Ananda Xenia Shakti’s “The Perfumed Garden,” released with Love Power the Band, unfolds less like a conventional single than like a carefully tended environment—an aural space that invites inhabitation rather than consumption. In that sense, it aligns with a strain of spiritually inclined music that prioritizes atmosphere and intention over narrative drive, asking the listener to linger, listen closely, and notice what changes internally over time.
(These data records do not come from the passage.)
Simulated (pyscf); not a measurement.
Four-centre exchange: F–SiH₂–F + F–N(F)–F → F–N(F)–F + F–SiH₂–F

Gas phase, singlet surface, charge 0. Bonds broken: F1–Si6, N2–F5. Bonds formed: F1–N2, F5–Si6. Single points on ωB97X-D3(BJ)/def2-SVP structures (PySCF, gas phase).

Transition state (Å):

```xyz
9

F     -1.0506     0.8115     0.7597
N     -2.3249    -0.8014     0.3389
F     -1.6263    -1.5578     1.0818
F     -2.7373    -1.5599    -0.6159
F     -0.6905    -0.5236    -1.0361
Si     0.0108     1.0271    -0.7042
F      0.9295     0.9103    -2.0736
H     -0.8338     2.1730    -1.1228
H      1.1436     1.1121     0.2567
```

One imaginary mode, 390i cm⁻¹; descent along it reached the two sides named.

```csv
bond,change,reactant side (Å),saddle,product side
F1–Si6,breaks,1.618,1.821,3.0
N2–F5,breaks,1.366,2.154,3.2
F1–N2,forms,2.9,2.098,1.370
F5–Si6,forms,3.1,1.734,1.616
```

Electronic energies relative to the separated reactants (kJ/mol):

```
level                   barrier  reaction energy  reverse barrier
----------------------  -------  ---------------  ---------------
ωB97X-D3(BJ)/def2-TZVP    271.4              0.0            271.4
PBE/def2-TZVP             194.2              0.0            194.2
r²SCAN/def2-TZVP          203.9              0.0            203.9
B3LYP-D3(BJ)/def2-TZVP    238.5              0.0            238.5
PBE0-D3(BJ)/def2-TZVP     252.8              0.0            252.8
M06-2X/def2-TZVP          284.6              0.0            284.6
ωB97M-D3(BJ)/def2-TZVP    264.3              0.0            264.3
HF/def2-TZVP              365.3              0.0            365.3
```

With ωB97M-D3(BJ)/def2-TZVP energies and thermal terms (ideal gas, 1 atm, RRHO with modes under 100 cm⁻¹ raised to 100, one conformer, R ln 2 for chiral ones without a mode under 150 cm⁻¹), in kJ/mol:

Shakti, a yogini and former punk musician, has long worked at the intersection of devotion and defiance, and “The Perfumed Garden” feels like a distilled expression of that duality. Her vocal approach is striking in its refusal to conform to Western pop expectations. She doesn’t aim for dramatic arcs or virtuosic display; instead, her voice circles around a handful of phrases with mantra-like persistence. The repetition of lines such as “I will walk to you” and “It’s everywhere” operates less as lyricism than as practice—an invitation to remain present with a single idea until its meaning deepens.
What’s notable is how unhurried the track feels. In an era when immediacy often masquerades as urgency, “The Perfumed Garden” trusts duration. The production, co-shaped with Saakhi, leaves deliberate pockets of space, allowing silence and sustain to function as active elements rather than gaps to be filled. This restraint lends the music a meditative quality, but it never drifts into passivity. There’s an undercurrent of momentum here, subtle but persistent, carried by rhythm and breath rather than tempo.
https://www.youtube.com/watch?v=FtOwukqrVDg
The song’s spiritual roots—drawn from Shakti’s time with the Baul singers of India—are present not as stylistic ornamentation but as structural philosophy. Baul music values lived experience over formal polish, and that ethos resonates throughout the track. The performance feels embodied, almost tactile, as if movement and sound were conceived simultaneously. You can imagine this piece extending naturally into dance, procession, or ritual without needing alteration.
There’s also an intriguing tension between refinement and rawness. While the track is clearly intentional in its construction, it resists over-definition. Melodic lines bend and blur; harmonic resolution remains open-ended. This ambiguity creates a sense of permeability, encouraging listeners to project their own emotional or spiritual associations onto the music. It’s less about transmitting a fixed message than about holding space for reflection.
By the time “The Perfumed Garden” reaches its closing moments, it doesn’t feel concluded so much as gently released. The song lingers, like a scent that stays with you after leaving a room, subtle yet unmistakable. In that way, Ananda Xenia Shakti and Love Power the Band offer something increasingly rare: a piece of music that values attentiveness, patience, and presence. It doesn’t demand belief or comprehension—only willingness. And in that quiet ask, it finds its power.